New Oriental Education & Technology Group (NYSE: EDU), a Beijing-based educational services provider, priced 7.5 million shares at $15 each on Wednesday, Sept. 6. That was above its original price range of $11 to $13 per share. The IPO opened at $22 and closed its opening day at $20.88, UP 39.2 percent from its initial offering price.

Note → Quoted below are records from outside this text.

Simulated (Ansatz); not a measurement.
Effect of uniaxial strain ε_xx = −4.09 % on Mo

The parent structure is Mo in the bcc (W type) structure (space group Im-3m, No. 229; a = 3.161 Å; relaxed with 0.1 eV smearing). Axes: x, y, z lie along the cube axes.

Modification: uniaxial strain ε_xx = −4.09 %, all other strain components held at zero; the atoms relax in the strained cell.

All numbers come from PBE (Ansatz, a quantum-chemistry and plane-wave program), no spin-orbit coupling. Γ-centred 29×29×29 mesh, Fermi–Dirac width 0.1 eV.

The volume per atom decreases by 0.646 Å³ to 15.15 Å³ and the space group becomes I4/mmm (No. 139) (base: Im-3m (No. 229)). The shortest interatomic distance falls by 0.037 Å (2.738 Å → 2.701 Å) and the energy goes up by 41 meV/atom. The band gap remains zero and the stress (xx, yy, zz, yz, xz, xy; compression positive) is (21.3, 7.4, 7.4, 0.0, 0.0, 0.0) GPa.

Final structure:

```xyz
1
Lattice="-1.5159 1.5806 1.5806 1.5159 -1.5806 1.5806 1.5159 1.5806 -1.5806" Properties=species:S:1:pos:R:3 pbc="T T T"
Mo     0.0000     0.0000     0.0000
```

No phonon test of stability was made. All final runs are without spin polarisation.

You have to go all the way back to May 11 to find a better opening-day winner:
Basin Water (Nasdaq: BWTR), a California-based designer of underground water systems, priced 6 million shares at $12 each. That was above its original filing range of 5 million shares at $8 to $10 each. The IPO popped for an opening-day gain of 41.6 percent when it closed at $16.99 per share. Since then, the air — or maybe the water — came out of the stock. On Sept. 8, it closed at $7 per share, DOWN 41.7 percent from its initial offering price.
The 2006 Moonshot:
This brings up the big question: “What was the sharpest opening-day winner so far in 2006?” Answer:
Chipotle Mexican Grill (NYSE: CMG), a Denver-based operator of about 500 fast-casual, Mexican food restaurants, priced 7.9 million shares at $22 each on Jan. 25. That was above its original price range of $15.50 to $17.50 per share. The IPO closed its opening day at $44, UP 100 percent above its initial offering price. Since then, it sold as high as $67.77 per share on May 9 and closed at $49.34 per share on Aug. 31, UP 124.3 percent from its offering price.
It has been the only deal to score an opening day of 100 percent or better so far in 2006.
Early September pricings
When the New Oriental Education IPO was priced on Wednesday evening, Sept. 6, it was the earliest September pricing of an IPO since 1998. Bankers priced two deals back then. They were:
Diversified Senior Services (pink sheets: DISS), a Winston-Salem, North Carolina-based provider of senior housing services, priced 1.5 million shares at $5 each on Jan. 8, 1998. The IPO opened at $7 per share and never sold any higher. On Sept. 8, 2006, it closed at 2.25 cents per share, DOWN a whopping lot from its initial offering price.
RAIT Investment Trust (NSYE: RAS), a Philadelphia-based real estate investment trust, or REIT, priced 2.8 million shares at $15 each on Jan. 8, 1998. On Sept. 8, 2006, it closed at $28.42 per share, UP 89.5 percent from its initial offering price.
Now let’s take a look at the present.
Setting the Stage
This week, there is nothing on the IPO calendar. But the stage has been set for the fall season. Consider the following:
- On Jan. 1, 2006, there were 135 IPOs in registration looking to raise $22.9 billion, according to available reports.
- From Jan. 1 through Sept. 8, 134 IPOs were priced that raised $25.4 billion.
- On Sept. 8, 2006, there were 182 IPOs in registration looking to raise $29.7 billion.
The Nasdaq Composite Index closed on Friday, Sept. 8 at 2,165.79, DOWN 1.79 percent for the year. That isn’t going to light a fire under the IPO market. However, it was UP 7.20 percent from its 2006 closing low, set on July 21. That rebound and the date are what count.
Under normal conditions, it takes about six to eight weeks for the IPO calendar to come to life after the stock market bottoms out.
Eight weeks after the Nasdaq’s 2006 closing low on July 21st takes us to the week of Sept. 18. That week’s calendar has eight IPOs on the launching pad, looking to raise $2.17 billion.